COLUMBIA — When ESPN’s "College GameDay" came to MU, show employees passed out rain ponchos to thousands of fans. But after the show ended, Francis Quadrangle was littered with them. Sustain Mizzou’s Tiger Tailgate Recycling program rushed to the rescue.
“I sent my best volunteers to clean up the quad,” said Maggie Holleman, Tiger Tailgate Recycling project coordinator. “There was a truck full of rain ponchos, literally thousands. It started to rain, and we had all of these unused or lightly used ponchos.”
The group collected the ponchos and gave them back to wet fans who needed them.
“It was an excellent way to reduce, reuse, recycle,” Holleman said. “We definitely reused.”
This was just one example of the ways that Tiger Tailgate Recycling, a project within Sustain Mizzou that focuses on recycling at football games, conserves resources. This autumn alone, the group collected 18.6 tons of recycled material at six home football games. This marks an increase from the 15.1 tons collected last year.

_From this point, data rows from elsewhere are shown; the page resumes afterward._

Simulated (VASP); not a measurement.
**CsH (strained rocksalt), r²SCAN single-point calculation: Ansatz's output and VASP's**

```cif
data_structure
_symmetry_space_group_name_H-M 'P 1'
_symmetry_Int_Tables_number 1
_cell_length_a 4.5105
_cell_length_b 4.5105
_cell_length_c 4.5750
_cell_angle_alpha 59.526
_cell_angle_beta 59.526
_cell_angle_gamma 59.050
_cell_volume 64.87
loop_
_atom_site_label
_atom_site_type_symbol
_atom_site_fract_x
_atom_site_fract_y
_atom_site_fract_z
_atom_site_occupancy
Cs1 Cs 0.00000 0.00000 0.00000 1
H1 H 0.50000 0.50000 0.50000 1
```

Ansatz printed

“I would definitely consider this year a success,” Holleman said. “We recycled more than last year, over a ton more. Eighteen tons is not too shabby. That is 18 tons that would be in a landfill.”
Tiger Tailgate Recycling volunteers work on football game days by splitting into two shifts. The volunteers in the first shift work for about three hours before the game. They cover each of the tailgating sites, distributing bags so that tailgaters can recycle.
Holleman said that tailgaters have gotten used to seeing the group. She said that a common response they hear is, "We’ve been waiting for you guys to come around."
The second shift of volunteers works during the game, clearing recycling bins that are overflowing.
Using two shifts is a new strategy for the group, Holleman said; in previous years, they operated using three shifts. She said that the group is still restructuring its method.
Holleman said that weather is one of the biggest challenges Tiger Tailgate Recycling faces.
“It’s hard to get people to come out and volunteer when it is either 30 degrees or raining,” Holleman said.
Ben Datema, student sustainability advisor with the Department of Student Life, became involved with the program in 2005 and said he has enjoyed seeing it evolve.
“My first volunteer experience at Mizzou was with Sustain Mizzou in 2005,” Datema said. “I fell in love with it and became more involved with Sustain Mizzou. I was president for a year and a half. As far as an educational experience, it was very helpful to me, certainly valuable.”
Datema said that the MU athletics department and the MU Sustainability Office, which began in 2009, have taken on larger roles in working with Tiger Tailgate Recycling.